/curling

Primary LanguageJupyter Notebook

Curling Shot by Shot Position Parsing

Extraction of curling shot and position data from pdf documents generated by CURLIT.

Article on this project is available on my website nwnht.ca.

There is also a notebook: src/predictions.ipynb that details making a better deduction of the hammer colour as well as predicting the winning team using player ratings and hammer colour. HTML and pdf versions are available in docs/predictions_notebook.

Article TLDR:

I have recently become more interested in curling as I spent the time to watch a few matches and began noticing the tactics being employed. This inspired me to create a dataset of 2100+ curling matches from 2016-2019 and look at some of the patterns that emerge.

Outline:

  1. Gather Data
  2. Parse Data
  3. Create Database
  4. Visualization

1. Gather Data

I found a large repository of data from the World Curling Federation(WCF) with the help of an article by Jordan Myslik. There are 2100+ pdfs showing shot-by-shot breakdowns of curling matches from 2016-2019. Each page of these documents holds a single end with 1-16 positions shown, one for each throw/shot. I wrote a couple functions to find and download the documents in download_pdfs.py.

Shot by Shot

2. Parse Data

The document text contains match information that is listed in the header of each page as well as the player, throw type, and throw rating for each shot. This was extracted by converting the pdf document to xml with the tool pdftohtml and then filtering through the text based on a number of criteria that are further detailed in my article.
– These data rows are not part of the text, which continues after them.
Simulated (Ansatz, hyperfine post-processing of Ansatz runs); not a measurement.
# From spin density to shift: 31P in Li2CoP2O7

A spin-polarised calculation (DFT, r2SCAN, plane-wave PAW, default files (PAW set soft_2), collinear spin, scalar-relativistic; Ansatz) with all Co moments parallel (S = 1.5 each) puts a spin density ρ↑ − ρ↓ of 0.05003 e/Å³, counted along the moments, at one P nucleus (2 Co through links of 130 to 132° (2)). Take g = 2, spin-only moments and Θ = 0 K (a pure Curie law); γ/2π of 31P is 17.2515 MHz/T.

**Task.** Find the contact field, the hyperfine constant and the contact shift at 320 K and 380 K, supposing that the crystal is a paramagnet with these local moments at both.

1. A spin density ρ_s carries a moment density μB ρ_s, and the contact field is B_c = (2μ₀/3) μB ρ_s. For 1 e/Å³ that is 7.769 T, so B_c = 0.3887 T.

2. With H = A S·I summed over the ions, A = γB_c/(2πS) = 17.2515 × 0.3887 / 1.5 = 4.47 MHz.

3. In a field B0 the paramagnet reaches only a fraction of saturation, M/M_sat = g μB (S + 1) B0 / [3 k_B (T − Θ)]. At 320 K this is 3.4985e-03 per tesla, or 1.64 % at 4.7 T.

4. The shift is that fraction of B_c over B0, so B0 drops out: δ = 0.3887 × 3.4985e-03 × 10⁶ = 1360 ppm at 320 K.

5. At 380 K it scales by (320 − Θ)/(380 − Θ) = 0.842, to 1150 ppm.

The stone positions within each 'frame' were parsed using some of the core functionality of OpenCV to create masks for the stone colours and find all of the contours. The contours found were then filtered to find the contours of interest and their locations saved relative to the centre of their respective house.

drawing

3. Create Database

I built a SQLite database with the schema shown below and populated it with the data parsed from the pdf documents.

SQLite Schema

4. Visulization

I created a number of visualizations along with analysis which can be seen in my article. Below are some of the interesting ones.

Throw Location Heatmap by Throw Number

Throw Location Heatmap

Throw Type Heatmap

Throw Type Heatmap

Example Match Summary

Match_Summary

Rating by Shot Type

Shot Type Distribution

Player Rating vs. Throw Count

Player Rating